On 27 December 2013 Malky Mackay was sacked by Vincent Tan following showdown talks, to be replaced on 2 January 2014 by Ole Gunnar Solskjær.[30] Cardiff were officially relegated from the Premier League on 3 May after suffering a 3–0 defeat away to Newcastle United.[31] They finished the season in last place with 30 points from 38 matches.

Finances[edit]

Malaysian businessman Vincent Tan is the owner of the club

The entity participating in the Premier League is "Cardiff City FC Limited", which is a member of the Football Association of Wales.[32] It is a wholly owned subsidiary of "Cardiff City Football Club (Holdings) Limited", which is the ultimate parent company of the group.[32] There is one shareholder owning 10% or more of the issued-share capital in the ultimate parent company, Vincent Tan, who holds 51%.[32]

Principal shareholder Tan from Malaysia is founder, major shareholder and, until 2013, chairman of the Berjaya group of companies.[33]

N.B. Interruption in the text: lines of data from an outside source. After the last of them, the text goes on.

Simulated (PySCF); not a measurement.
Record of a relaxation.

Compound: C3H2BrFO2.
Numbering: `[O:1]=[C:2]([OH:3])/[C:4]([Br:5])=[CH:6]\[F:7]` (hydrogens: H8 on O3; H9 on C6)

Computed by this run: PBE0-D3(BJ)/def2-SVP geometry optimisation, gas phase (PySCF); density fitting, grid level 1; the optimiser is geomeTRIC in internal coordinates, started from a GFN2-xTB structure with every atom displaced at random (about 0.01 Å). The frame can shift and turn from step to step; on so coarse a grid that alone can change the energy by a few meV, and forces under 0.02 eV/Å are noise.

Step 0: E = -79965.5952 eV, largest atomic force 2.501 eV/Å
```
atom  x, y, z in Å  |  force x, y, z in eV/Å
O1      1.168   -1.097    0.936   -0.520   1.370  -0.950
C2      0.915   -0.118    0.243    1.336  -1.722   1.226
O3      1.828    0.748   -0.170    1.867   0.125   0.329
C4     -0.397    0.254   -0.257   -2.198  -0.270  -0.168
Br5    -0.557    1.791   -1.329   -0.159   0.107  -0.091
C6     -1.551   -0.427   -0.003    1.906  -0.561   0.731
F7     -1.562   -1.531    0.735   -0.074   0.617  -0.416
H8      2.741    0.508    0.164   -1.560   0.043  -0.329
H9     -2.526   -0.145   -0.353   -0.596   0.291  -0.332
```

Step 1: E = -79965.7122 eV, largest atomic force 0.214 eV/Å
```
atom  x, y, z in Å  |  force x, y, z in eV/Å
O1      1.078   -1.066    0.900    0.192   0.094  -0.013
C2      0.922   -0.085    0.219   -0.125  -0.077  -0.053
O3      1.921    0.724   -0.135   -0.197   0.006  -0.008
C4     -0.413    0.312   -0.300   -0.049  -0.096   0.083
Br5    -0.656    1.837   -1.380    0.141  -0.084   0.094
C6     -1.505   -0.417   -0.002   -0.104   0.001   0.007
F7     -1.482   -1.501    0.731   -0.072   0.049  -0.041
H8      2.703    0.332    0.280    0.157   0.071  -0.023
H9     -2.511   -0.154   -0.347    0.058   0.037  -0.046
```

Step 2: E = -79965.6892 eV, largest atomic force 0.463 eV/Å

In January 2014, the club's financial records for the fiscal period up to May 2013 were revealed.[34] According to the released figures, Cardiff City have recorded a £30 million loss, taking their overall level of debt to £118 million, of which £66 million is owed to owner Vincent Tan from loans to the club, even after the Malaysian businessman converted £2.5 million into shares and wrote off £5 million in interest owed.[34]

The accounts also show "life president" Sam Hammam’s Langston company was paid £22 million to address the historic debt it was owed, including a one-off payment of £15 million along with further non-interest bearing payments totalling £7 million over a seven-year period.[34]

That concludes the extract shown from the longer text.